Reflections and Predictions From Somewhere Around Half Way

We have entered January which means many changes for me. Firstly, we are now in 2018! After seeing what 2017 has brought me I can't begin to imagine the experiences will be a part of 2018. Secondly, I turned 17 years old and the reality of that is a scary thing. Being one year from legal adulthood really makes me want to pull the brake switch. Thirdly, I am roughly half way through my exchange.
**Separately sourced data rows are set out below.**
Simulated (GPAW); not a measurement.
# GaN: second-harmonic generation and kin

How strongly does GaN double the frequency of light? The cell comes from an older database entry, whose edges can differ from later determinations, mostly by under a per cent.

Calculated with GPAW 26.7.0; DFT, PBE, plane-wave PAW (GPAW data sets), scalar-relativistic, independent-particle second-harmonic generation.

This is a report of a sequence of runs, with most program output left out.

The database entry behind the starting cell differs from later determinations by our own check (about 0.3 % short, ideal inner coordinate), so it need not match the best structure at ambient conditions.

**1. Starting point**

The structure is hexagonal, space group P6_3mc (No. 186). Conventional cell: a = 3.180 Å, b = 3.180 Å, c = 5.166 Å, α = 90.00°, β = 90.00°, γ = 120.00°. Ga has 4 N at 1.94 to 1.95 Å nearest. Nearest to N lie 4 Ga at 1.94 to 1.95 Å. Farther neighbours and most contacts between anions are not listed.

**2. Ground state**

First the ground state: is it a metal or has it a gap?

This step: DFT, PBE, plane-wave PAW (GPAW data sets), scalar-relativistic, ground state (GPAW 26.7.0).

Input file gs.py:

I arrived here in Germany just five months ago, but I've become so adjusted to life here that I sometimes trick myself into thinking I've lived here my whole life. Standing at the tipping point of the year gives me a hypothetical viewpoint as to what I've done so far and what's to come. Looking backwards I see my personal growth and development. I've learned how to compromise, follow the rules I might not agree with, and how to make my own thoughts and wishes clear through discussion. Additionally, the lack of preconceptions I had when signing up has done me well. I had no clue what to expect, which has allowed me to take every day step-by-step without comparing it to some ideal I dreamed up in the States. In this situation I see it fit to use my very pessimistic saying "Have no expectations and you'll never be disappointed." Being a foreigner living in a country I don't call my own has not really changed my mindset, because I don't particularly see myself as foreign. There hasn't been much discrimination between myself and my German peers which leads me to believe that I am not really something exotic here. There was never a spotlight shined on me for being an exchange student simply because it is such a common occurrence in Europe. As far as carrying over an image of America goes, I'd say I've been relatively successful in doing so. My definition of success here is that I haven't given a bad one. When topics regarding America are brought, I am a bit more Swiss in that I remain very neutral and don't give my personal thoughts on politics or world issues. To measure my ability in German I've been asking people if they consider me to be fluent and I've received a resounding "yes." It is a great confidence booster to know that cramming vocabulary and repeating sentences mid-conversation to make sure I have correct grammar has improved my language skills. Additionally, as of late, my friend-making skills have seen improvement as well.

With all that in mind, I am very interested to use this knowledge to make the best of my next fiveish months. Now that I've become settled and proficient in the language I plan on having a much more involved lifestyle. I want to join a paddling club to meet more people and enjoy the sports I love, I'll be looking at opportunities for community service, getting into contact with my Bundestagsabgeordneter which is a very long title for the American equivalent of a congressman to discuss my program and develop American-German relations on a more professional level, and the largest plan of these all is that I will be changing families. I am very excited to be moving this Friday to Eitorf, a town east of Bonn. I am not in relocating due to problems with my previous family; rather, their own son is coming back from his exchange with brings up the problem of space. I knew that a switch would have to happen since September, but only recently I found out where to.

The first half has given me the understanding and experience I need to make sure I drive this all the way home as smoothly as possible and get everything I can out of my exchange. I am looking forward now at the good things to come.